Powers on stage in 2022.
Powers on stage in 2022. Photograph: Scott Dudelson/Getty Images

Seemingly a magnet for chaos, pulverising noise and unpredictable drug addicts, Powers soon found himself in the Bad Seeds. It was at the peak of Nick Cave’s heroin addiction, when he was living in Berlin and could often be found strutting around with a handgun. Powers played on the albums Tender Prey and The Good Son, with the former an especially torrid time. “Professionally I was on the up but everyone was in a downward spiral and crashing,” he says. “When I started writing about this period I was like, ‘Wow, that was fucking awful.’” He writes about an afterparty that ended up in his hotel room where “people were fucking and shooting up”; the police raided the hotel after Alexander Hacke from Einstürzende Neubauten started throwing glasses into the swimming pool.

Soon Powers’ spiritual home, the Gun Club, was calling again. “I was caught between the devil and the deep blue sea,” Powers writes. “Between Nick Cave and Jeffrey Lee Pierce. Both immeasurably brilliant and tortured artists, both extremely fucked-up, high-maintenance individuals.” When Cave’s then girlfriend Bunny OD’d and died, it proved a moment of clarity for Powers. He entered Narcotics Anonymous. Bunny’s death, he says, “brought back all the feelings of senselessness, frustration, and anger that had overwhelmed me when Theresa was murdered”.

The Gun Club finally petered out in 1995 and a year later Pierce died of a brain haemorrhage, age 37. Powers ends his book in tribute to Pierce, even skipping over the band he’s fronted since 2009, the excellent garage-rock groove outfit the Pink Monkey Birds.

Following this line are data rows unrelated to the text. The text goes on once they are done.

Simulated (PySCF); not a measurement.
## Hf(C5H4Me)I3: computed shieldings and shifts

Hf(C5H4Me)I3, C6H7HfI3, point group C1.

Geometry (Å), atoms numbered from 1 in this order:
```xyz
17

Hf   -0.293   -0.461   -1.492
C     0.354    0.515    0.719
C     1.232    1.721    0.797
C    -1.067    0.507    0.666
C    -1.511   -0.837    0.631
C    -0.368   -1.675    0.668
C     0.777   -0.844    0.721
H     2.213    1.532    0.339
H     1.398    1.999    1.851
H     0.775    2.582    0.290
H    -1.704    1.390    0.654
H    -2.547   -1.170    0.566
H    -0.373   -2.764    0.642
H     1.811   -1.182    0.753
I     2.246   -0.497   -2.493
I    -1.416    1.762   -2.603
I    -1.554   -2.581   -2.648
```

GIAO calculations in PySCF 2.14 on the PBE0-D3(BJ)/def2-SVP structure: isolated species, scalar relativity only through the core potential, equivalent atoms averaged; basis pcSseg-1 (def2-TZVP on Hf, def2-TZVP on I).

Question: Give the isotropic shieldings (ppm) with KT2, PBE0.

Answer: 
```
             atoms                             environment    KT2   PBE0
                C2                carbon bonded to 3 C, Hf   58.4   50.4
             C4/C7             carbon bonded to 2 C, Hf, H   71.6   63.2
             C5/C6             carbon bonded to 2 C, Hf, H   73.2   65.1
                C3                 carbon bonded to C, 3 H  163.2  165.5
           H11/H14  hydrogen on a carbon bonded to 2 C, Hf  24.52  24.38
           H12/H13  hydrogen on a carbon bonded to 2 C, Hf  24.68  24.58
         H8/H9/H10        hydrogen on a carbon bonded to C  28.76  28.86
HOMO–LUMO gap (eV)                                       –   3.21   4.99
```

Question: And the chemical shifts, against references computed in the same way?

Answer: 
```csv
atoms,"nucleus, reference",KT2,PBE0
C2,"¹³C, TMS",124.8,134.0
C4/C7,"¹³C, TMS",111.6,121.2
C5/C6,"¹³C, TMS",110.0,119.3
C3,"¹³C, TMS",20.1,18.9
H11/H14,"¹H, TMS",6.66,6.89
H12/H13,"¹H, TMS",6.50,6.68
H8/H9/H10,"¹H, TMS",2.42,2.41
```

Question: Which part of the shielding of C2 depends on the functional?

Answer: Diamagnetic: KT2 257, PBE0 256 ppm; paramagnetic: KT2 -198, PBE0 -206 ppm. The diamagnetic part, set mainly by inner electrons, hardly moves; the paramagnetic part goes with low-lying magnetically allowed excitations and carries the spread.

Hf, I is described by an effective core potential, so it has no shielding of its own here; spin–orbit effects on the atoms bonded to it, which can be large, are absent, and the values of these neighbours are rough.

“The main thrust of everything was my relationship with Jeffrey,” he says. “There are many ways people look at Jeffrey: drug addict, own worst enemy, talented, tortured, all somewhat true, but he was also an incredible friend, teacher, dreamer and amazing visionary. I felt privileged to be in his company while he was on earth. I owe everything to him. I miss him. Just from our fandom, we created magic.”

• Some New Kind of Kick: A Memoir by Kid Congo Powers is published 20 October on Omnibus Press.